This time, the guilty party is not The Associated Press. Rather, it's USA Today, which as you might recall used to employ an actual religion writer. It could use one right about now.
This story, which originated with Gannett sister paper The Tennessean, is a long, winding ode to same-sex marriage disguised (not extremely well) as a news story.
Let's start at the breathless top:
The couple buys a marriage license, a recognized officiant signs it and it's refiled with the local government. That's a legal marriage, and in 14 states — with Illinois just the governor's signature away from becoming the 15th — that's a process open to both straight and gay couples.
Getting the church on board is a little more complicated. The issue of whether clergy should officiate same-sex marriages is dividing an increasing number of denominations.
Now, a retired Nashville bishop has become the latest to draw headlines on the issue — reversing course from a path that, four decades ago, had him playing a key role in sending the church down a path of resistance to change.
The Evangelical Lutheran Church in America began allowing individual congregations to recognize same-sex marriages in 2009. Episcopalians adopted a same-sex marriage rite in July 2012, although a number of individual dioceses — including the one in Tennessee — chose not to allow it. The Presbyterian Church (USA) came close to approving same-sex marriages in 2012 but narrowly defeated the measure.
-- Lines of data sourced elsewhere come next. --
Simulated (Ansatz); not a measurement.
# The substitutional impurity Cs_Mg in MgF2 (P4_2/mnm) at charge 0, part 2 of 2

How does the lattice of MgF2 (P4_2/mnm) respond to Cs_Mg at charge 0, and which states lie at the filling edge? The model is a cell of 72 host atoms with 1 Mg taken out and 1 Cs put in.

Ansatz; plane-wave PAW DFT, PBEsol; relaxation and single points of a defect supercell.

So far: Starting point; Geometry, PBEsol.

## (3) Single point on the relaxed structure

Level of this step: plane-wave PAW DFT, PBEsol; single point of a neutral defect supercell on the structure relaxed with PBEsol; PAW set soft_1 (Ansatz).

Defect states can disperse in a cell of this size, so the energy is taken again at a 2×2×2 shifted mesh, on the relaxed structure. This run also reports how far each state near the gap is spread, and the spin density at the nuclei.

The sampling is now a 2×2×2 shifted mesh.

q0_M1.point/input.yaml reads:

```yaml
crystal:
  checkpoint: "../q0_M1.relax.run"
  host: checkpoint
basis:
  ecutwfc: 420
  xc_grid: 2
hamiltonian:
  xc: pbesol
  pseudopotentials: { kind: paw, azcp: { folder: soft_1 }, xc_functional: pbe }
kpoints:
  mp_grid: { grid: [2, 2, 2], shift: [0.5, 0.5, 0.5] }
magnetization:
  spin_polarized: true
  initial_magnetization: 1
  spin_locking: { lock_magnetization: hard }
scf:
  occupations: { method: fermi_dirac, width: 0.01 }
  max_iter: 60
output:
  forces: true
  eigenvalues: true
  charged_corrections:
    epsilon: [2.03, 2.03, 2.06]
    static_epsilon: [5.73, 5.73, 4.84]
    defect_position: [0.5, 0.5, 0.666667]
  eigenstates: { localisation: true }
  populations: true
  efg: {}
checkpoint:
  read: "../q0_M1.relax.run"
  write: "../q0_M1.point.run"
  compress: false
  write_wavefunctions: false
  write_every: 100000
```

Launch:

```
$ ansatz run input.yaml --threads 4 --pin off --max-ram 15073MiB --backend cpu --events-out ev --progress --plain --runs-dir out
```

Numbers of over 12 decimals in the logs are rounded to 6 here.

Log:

And United Methodists, the nation's largest mainline Protestant denomination, are nowhere close after debating the issue for decades.
That hasn't stopped pastors nationwide from defying church doctrine and performing those ceremonies. Some call it ecclesiastical disobedience. Others call it biblical obedience. Either way, it's exposing them to church discipline, with potential punishments ranging from verbal rebukes to loss of their ordinations — and the financial implications that go with it.
Um, OK. Did everyone learn something new? I had no idea same-sex marriage was causing debate within denominations.
Apparently, the news peg is that a retired bishop (a Methodist, we find out deep in the story) performed a same-sex marriage:
Despite warnings from his denomination that he'd be violating the faith's Book of Discipline, Bishop Melvin Talbert traveled from Nashville to near Birmingham, Ala., to perform the Oct. 26 wedding of Joe Openshaw and Bobby Prince. They were legally married Sept. 3 in Washington, D.C., but wanted a church wedding. Openshaw said he specifically wanted Talbert to officiate since the bishop had spent years supporting Methodist gays and lesbians.
That wasn't Talbert's stance 40 years ago at the 1972 Methodist general conference, which adopted language saying homosexuality is incompatible with Christianity. His views changed several years later, when he was invited to a weekend seminar of gay and straight Methodists; participants could not reveal which they were until the end.
The revelation destroyed his stereotypes. The married father and grandfather brought the issue to a head last year, when the denomination voted against removing the language he had helped put in.
"I declared those laws that prohibited clergy from marrying gay and lesbian folk and using the church for that purpose are immoral, unjust, they are evil, and they no longer deserve our loyalty and support," he said. "It's time for us to do the right thing."
But what about voices within the United Methodist Church who believe Talbert is doing the wrong thing? How do they respond to him defying the denomination and winning swooning headlines?
Ah ha ha. USA Today makes not even a token attempt to quote anyone on the other side.
Just for kicks and grins, what might an opposing viewpoint have looked like in this rambling report? Here's a chunk of a recent Religion News Service story on the United Methodist debate:
John Lomperis, United Methodist program director of the Institute on Religion and Democracy, said clergy cannot choose which church laws to follow, and he said bishops should hold them accountable for breaking laws.
“If there are meaningful consequences, there could be a meaningful healing,” he said. “If you end up getting suspended or losing your clergy credentials, it might not be so attractive.”
Lomperis said church law should not change simply to reflect the growing support for gays in American society.
“We’re not a weather vane,” he said. “We are actually a global church. We are not seeing these social, secular shifts in global Africa. I would see it as ethnocentric for the church to take its cues from just the American culture.”
My point: If USA Today wants to be a newspaper and not an advocacy organization, it needs to commit some actual journalism. That did not occur in this case.